But the best of all, is talking. Really talking. Which is why, I also wish, every time I am posting a blog, that we were all of us miraculously reunited over a glass of wine and an endless amount of free time to let ourselves and our recent stories unfold. What do we really think? How do we really feel? What hurts, lately? What feels good? Why? And when it was all over, we'd go home thinking how good it felt to be alive, to be really connected, and to have maybe the tiniest hint of why we are all here.

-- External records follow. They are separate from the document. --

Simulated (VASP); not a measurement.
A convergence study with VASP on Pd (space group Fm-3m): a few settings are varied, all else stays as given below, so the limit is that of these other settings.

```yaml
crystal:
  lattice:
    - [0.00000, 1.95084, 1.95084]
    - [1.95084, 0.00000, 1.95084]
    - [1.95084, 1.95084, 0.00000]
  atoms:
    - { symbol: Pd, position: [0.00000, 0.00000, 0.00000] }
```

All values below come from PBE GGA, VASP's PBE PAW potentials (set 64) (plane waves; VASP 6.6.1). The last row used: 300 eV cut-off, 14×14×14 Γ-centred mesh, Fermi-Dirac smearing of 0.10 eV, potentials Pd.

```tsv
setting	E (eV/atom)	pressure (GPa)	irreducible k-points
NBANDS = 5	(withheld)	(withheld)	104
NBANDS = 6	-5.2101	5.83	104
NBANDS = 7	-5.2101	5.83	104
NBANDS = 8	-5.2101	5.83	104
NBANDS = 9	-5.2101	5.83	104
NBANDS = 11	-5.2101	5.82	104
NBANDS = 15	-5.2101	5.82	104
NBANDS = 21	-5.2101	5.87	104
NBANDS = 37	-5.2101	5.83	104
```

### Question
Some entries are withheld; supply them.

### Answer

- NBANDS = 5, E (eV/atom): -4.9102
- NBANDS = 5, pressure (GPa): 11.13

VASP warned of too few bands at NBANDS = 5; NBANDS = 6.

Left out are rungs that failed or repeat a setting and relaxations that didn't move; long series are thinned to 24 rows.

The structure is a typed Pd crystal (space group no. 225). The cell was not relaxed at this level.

(On that note, thanks to Joselin Martin for her fabulous posts on Journey Not Destination about running, being an athlete, running with MS, and the sheer persistence most things worthwhile require. It's been a joy to read, deeply satisfying. Nothing small-talky about it.)

Wednesday, March 10, 2010

The Cove is Secret No More


God knows I've quoted this before, but let's get it out there again:
Margaret Mead once famously said
'Never doubt that a small group of thoughtful, committed people
can change the world.
Indeed, it is the only thing that ever has.'

See 'The Cove'.
Not just because it won an Academy Award for best documentary of the year.
But because it's intelligent, humane, important, unflinching, truthful, necessary.
And because a small group of people can change the world.
And if we're lucky, we can be some of them.

-Janet

Monday, March 08, 2010

The Oscars May Not Feel Like History


But today they are.
And as much as the Academy Awards are often ridiculous and political and shame-facedly wrong ('Crash'? You've got to be joking)
a woman, yes, a woman, finally won not just Best Director, but Best Picture as well.
Some facts are in order here.
Yes, Kathryn Bigelow started out as an extremely talented artist.
Yes, she studied under Susan Sontag. As in: Susan Sontag.
Yes, she was in direct competition with her ex-husband, another kind of glorious first.
Yes, she's only the fourth woman ever nominated for Best Director in the history of the awards. Which is, yes, a weeping crying idiotic shame.
But she won.
And more importantly than that simple historic fact is this:
She and The Hurt Locker deserved it.
One small film - the lowest grossing film to win Best Picture in Oscar history - that almost went straight to DVD,
that almost wasn't distributed, that almost no one saw.
Until now.
With a woman finally holding the gold in her arms.
For the first time in years, to paraphrase Michelle Obama, I'm proud of the Academy Awards again.

- Janet

Tuesday, March 02, 2010

Of Earthquakes, Squashed Fingernails, and the Passage of Time


I am practically numb with the news. The deceased. The buried, still to be dug out. The fight for food and water. The sense of hopelessness for Haiti. Horror for Chile. I feel for these people, deeply, and yet, even as sadness and disbelief hog the marquee of my emotions, that other side of my brain grapples with the more existential side of it. The small opening act that gets less attention in the news: What does it mean?

Maybe it doesn't mean anything. I sometimes think that assigning meaning is the task of idiots. (Case in point: Pat Robertson's assertion that the earthquake in Haiti was God's payback for that country's pact with the devil.) And maybe meaning isn't even the right word at all. Maybe what I'm looking for is a kind of sense. Or something to take away from all this. Something instructive. And what I get, while the link isn't at all linear, has something to do with time.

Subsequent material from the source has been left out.